June 23, 2007
NY Times: Tax Angle of Tribune Deal
Interesting article in today's New York Times: A Lifeline of Sorts to Newspapers, by Joe Nocera:
I wanted to hear what Mr. Zell had to say about his recent — how to describe it? “Takeover?” “Bear hug?” “Assumption of control?”— of the Tribune Company, owner of The Chicago Tribune, The Los Angeles Times, a handful of television stations and the Chicago Cubs, among other assets.
As Zell deals go, this hardly ranks among his biggest; he’s putting up a “mere” $250 million to gain control of a company with $5.5 billion in revenue last year. But what it lacks in economic heft, it more than makes up for in complexity. When the deal closes, probably at the end of the year, the Tribune Company will go from being a public company to a private S corporation, meaning it will pay no corporate taxes. Its sole owner will be an employee stock ownership plan, which is essentially a fund, owned by employees, which owns the company’s stock. ESOPs also pay no taxes, meaning that both the company and its owner will no longer be taxpayers. Mr. Zell, who will become chairman of the company, will immediately recoup his $250 million and then reinvest an additional $315 million (don’t ask). He’ll have an option to buy 40% of the company for another $500 million to $600 million. (If he does so, he will become the one taxpayer in the deal.)
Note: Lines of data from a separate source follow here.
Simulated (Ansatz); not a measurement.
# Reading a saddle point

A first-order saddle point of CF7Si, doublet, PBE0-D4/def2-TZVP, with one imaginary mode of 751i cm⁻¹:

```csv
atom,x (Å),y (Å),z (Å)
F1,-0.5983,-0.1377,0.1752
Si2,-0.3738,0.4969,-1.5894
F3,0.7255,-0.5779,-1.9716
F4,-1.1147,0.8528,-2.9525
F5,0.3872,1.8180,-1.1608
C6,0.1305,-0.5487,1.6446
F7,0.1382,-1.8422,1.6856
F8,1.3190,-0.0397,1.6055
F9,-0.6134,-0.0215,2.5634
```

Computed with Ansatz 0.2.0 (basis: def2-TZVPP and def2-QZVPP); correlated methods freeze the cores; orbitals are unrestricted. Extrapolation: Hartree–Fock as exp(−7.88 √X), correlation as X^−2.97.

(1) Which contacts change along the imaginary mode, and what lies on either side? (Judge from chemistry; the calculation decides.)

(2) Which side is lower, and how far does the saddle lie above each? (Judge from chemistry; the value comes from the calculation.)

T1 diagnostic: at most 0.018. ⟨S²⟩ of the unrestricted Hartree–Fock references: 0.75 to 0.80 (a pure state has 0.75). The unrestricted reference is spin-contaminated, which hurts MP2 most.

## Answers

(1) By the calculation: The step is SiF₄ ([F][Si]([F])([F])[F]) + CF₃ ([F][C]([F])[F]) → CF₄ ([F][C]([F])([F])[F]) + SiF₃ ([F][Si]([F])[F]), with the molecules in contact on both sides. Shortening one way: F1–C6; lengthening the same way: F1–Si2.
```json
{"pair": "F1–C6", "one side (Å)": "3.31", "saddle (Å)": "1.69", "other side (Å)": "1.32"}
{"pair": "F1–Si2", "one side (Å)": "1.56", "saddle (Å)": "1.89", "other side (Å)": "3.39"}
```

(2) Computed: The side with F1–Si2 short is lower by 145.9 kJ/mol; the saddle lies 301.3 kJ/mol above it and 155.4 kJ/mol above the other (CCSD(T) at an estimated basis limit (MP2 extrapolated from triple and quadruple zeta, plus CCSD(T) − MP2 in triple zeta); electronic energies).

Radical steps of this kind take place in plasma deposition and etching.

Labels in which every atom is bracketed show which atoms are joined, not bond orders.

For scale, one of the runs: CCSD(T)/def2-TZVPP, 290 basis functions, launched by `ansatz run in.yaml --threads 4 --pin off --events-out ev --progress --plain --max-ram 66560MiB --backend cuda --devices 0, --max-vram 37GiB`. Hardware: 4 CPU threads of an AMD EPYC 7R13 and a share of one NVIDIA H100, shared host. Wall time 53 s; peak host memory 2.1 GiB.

The Tribune Company will be laden with debt, $13 billion in all, which it plans to pay down in part with the extra cash flow that is generated from not having to pay taxes. If the company does well — or even just decently — everyone will make out, starting with the employees whose stock in the ESOP will be worth a lot more than $28 a share, the discounted price the ESOP paid for it. But if it continues to sink — and just this week, the Tribune Company announced that May revenue fell 11.1% — then the company could wind up in default, which would hurt everyone, starting, again, with the employees, who would lose the value of their ESOP shares. ...
What most seemed to excite him was the ESOP itself. And why not? As the Lehman Brothers tax expert Robert Willens said, “He is using it in a way that no one has ever done before.” Mostly, ESOPs are set up when family owners want to cash out of privately held companies and turn them over to their employees. Mr. Zell, by contrast, is using it to buy out the shareholders of a large public corporation —and turn it into a tax-free private company.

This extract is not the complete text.